Opinion
2015-10556, Ind. No. 10126/14.
10-04-2017
Paul Skip Laisure, New York, NY (Michael Arthus of counsel), for appellant. Richard A. Brown, District Attorney, Kew Gardens, NY (John M. Castellano, Johnnette Traill, William H. Branigan, and Amy E. Markel of counsel), for respondent.
Paul Skip Laisure, New York, NY (Michael Arthus of counsel), for appellant.
Richard A. Brown, District Attorney, Kew Gardens, NY (John M. Castellano, Johnnette Traill, William H. Branigan, and Amy E. Markel of counsel), for respondent.
MARK C. DILLON, J.P., CHERYL E. CHAMBERS, JEFFREY A. COHEN, and ANGELA G. IANNACCI, JJ.
Appeal by the defendant from a judgment of the Supreme Court, Queens County (Lopez, J.), rendered October 13, 2015, convicting him of criminal possession of a controlled substance in the third degree, criminal possession of a controlled substance in the fifth degree, and unlawful possession of marijuana (two counts), upon a jury verdict, and imposing sentence.
ORDERED that the judgment is affirmed.
The defendant was a passenger in a vehicle in which two canisters containing illegal drugs were present. One canister contained 48 small bags of marijuana, and the other canister contained 26 small bags of crack cocaine. When police officers approached the vehicle, one of the officers saw the defendant trying to hide the canister containing the marijuana under his seat. The canister containing the crack cocaine was in plain sight on the seat in the back of the vehicle.
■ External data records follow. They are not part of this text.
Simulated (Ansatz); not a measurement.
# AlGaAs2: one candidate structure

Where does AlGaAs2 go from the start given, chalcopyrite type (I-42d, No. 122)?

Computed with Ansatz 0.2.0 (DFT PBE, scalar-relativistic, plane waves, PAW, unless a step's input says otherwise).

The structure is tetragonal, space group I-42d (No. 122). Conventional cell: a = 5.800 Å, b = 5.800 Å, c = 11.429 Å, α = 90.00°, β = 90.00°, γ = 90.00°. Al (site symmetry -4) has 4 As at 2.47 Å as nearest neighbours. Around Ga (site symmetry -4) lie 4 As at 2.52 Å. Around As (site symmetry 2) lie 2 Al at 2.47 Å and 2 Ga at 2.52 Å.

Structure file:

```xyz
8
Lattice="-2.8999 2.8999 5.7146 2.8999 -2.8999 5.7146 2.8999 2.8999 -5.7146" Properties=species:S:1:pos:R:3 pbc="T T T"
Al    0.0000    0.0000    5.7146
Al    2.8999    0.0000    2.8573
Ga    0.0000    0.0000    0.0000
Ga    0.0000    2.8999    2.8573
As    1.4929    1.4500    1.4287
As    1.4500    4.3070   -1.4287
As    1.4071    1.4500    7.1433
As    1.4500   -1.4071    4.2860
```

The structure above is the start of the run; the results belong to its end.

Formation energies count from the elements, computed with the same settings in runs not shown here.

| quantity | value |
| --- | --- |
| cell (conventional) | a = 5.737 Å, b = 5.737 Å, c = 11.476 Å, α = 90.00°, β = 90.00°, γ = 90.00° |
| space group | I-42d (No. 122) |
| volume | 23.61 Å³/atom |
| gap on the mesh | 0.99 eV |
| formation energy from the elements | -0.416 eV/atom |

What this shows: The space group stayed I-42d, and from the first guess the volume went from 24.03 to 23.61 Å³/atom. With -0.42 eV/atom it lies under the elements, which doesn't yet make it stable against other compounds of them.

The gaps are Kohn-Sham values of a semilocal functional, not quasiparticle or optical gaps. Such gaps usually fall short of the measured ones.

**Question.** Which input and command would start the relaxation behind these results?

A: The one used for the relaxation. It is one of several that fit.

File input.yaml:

The defendant's contention that the evidence was legally insufficient to support his conviction of criminal possession of a controlled substance in the third degree is unpreserved for appellate review, as defense counsel made only a general motion for a trial order of dismissal based upon the People's alleged failure to make out a prima facie case (see CPL 470.05 [2 ]; People v. Hawkins, 11 N.Y.3d 484, 491–492, 872 N.Y.S.2d 395, 900 N.E.2d 946 ; People v. Katehis, 117 A.D.3d 1080, 1081, 986 N.Y.S.2d 570 ; People v. Chance, 105 A.D.3d 758, 759, 962 N.Y.S.2d 620 ). In any event, viewing the evidence in the light most favorable to the prosecution (see People v. Contes, 60 N.Y.2d 620, 467 N.Y.S.2d 349, 454 N.E.2d 932 ), we find that it was legally sufficient to establish the defendant's guilt of that crime beyond a reasonable doubt. It was reasonable for the jury to infer that the presence of two different types of illegal drugs inside the vehicle, packaged for sale, coupled with the defendant's attempt to hide one of the canisters, indicated that the defendant was a knowing participant in a drug-selling operation (see e.g. People v. Warrington, 192 A.D.2d 735, 736, 597 N.Y.S.2d 119 ). Additionally, in fulfilling our responsibility to conduct an independent review of the weight of the evidence (see CPL 470.15[5] ; People v. Danielson, 9 N.Y.3d 342, 849 N.Y.S.2d 480, 880 N.E.2d 1 ), we are satisfied that the verdict of guilt on that count was not against the weight of the evidence (see People v. Romero, 7 N.Y.3d 633, 826 N.Y.S.2d 163, 859 N.E.2d 902 ).